The Southern Poverty Law Center, the Alabama-based nonprofit long known for tracking and litigating against hate groups, was indicted Wednesday on 11 federal counts including wire fraud, bank fraud, and money laundering, the Department of Justice announced.
Federal prosecutors allege that between 2014 and 2023, the SPLC secretly funneled more than $3 million in donor funds to members of extremist organizations, including the Aryan Nations, the National Socialist Party of America, and the United Klans of America. The DOJ claims the payments were disguised using "fictitious entities" designed to conceal where the money was going.

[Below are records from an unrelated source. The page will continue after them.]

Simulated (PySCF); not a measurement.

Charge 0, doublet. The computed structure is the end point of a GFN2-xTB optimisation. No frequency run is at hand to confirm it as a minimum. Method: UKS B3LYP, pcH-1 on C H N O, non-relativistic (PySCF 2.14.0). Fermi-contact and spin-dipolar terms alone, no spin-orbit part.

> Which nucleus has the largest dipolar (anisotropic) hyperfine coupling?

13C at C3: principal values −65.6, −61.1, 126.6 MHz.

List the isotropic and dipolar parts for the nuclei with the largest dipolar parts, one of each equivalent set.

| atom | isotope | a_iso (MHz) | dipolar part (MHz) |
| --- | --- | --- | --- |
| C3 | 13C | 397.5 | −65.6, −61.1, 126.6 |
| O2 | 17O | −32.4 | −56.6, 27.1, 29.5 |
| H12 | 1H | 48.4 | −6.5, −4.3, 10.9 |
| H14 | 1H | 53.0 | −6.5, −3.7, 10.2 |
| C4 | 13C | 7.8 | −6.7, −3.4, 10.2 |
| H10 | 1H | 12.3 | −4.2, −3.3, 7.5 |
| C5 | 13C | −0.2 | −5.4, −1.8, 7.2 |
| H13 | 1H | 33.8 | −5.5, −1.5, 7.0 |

The SPLC has pushed back on the characterization. The organization says it paid these individuals as confidential informants to gather intelligence on extremist activities, a practice it argues is consistent with its mission to monitor and expose hate groups.
Legal analyst Jonathan Turley, appearing on Fox News Wednesday, described the case as deeply ironic given the SPLC's history of pursuing asset forfeiture against groups like the Ku Klux Klan. "The irony is also that it was the Center that sought to seize assets from groups like the KKK. Now the U.S. government is trying to, through forfeiture, seize the assets of the Center," Turley said. He called it "very rare" to see a non-law enforcement organization running covert informant operations of this kind, and said the SPLC had drifted into being a "more blatantly political organization" in recent years.
The indictment has drawn attention to past criticism of the SPLC from prominent conservative figures. Posts from Elon Musk and the late Turning Point USA founder Charlie Kirk, both of whom had been publicly criticized by the SPLC, circulated widely Wednesday. Musk wrote on X last October that the SPLC "spreads hate propaganda relentlessly" and "needs to be shut down." Kirk, who died last year, had called the SPLC a "hate group" and said being listed on its registry of extremist organizations was "a badge of honor."
The SPLC had labeled Turning Point USA a hate group and separately accused Musk of making a Nazi salute at a Trump inaugural event, a claim Musk denied.
The organization now faces potential asset forfeiture as part of the federal prosecution. No trial date has been announced.